In the Age of Cord-Cutting, Super Bowl Still Draws in Huge Television Crowd

February 8, 2016, 10:10 PM UTC
Carolina Panthers vs. Denver Broncos
SANTA CLARA, CA - FEBRUARY 07: DeMarcus Ware (94) of the Denver Broncos hoists the trophy in a crowd of teammates and family after the game. The Denver Broncos played the Carolina Panthers in Super Bowl 50 at Levi's Stadium in Santa Clara, Calif. on February 7, 2016.
Photograph by Joe Amon — Denver Post via Getty Images

Super Bowl 50 was the third most-watched Super Bowl in U.S. history with 111.9 million Americans watching the game on television, ratings data showed on Monday.

The TV audience for Sunday’s showdown on CBS (CBS) between the Denver Broncos and the Carolina Panthers was below the record 114.4 million viewers who watched the Super Bowl in 2015, Nielsen figures showed.

The Super Bowl is traditionally the most-watched television event annually in the United States, and TV audiences have risen for five of the last six Super Bowl contests. The 2014 matchup drew 112.2 million.

The 2016 figures do not include audience numbers for people who watched the game online, where CBS streamed the broadcast live for free.

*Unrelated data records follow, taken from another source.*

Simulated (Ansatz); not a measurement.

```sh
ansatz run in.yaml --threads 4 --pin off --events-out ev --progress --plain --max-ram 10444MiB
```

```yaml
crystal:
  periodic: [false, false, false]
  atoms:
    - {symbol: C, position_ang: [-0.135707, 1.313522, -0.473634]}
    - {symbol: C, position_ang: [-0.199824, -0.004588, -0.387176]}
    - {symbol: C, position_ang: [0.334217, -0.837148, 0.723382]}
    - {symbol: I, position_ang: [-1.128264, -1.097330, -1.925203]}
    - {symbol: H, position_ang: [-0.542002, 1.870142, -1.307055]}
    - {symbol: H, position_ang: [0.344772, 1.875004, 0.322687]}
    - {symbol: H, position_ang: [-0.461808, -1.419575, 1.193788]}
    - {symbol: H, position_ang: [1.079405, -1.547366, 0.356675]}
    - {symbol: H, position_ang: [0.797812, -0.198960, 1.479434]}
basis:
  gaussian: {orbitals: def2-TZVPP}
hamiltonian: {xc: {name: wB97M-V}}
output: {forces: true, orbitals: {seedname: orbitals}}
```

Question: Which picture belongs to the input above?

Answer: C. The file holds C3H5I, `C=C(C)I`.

Sunday’s Super Bowl also drew big numbers on social media, with some 200 million posts, comments or likes on Facebook during the game, and 3.9 million Tweets during the halftime show that starred Coldplay, Beyonce and Bruno Mars, Facebook and Twitter said.

Following the Super Bowl, a special live edition of “The Late Show with Stephen Colbert” drew 21.1 million viewers, about three times the show’s prior largest audience which occurred when Colbert took over as host in September 2015.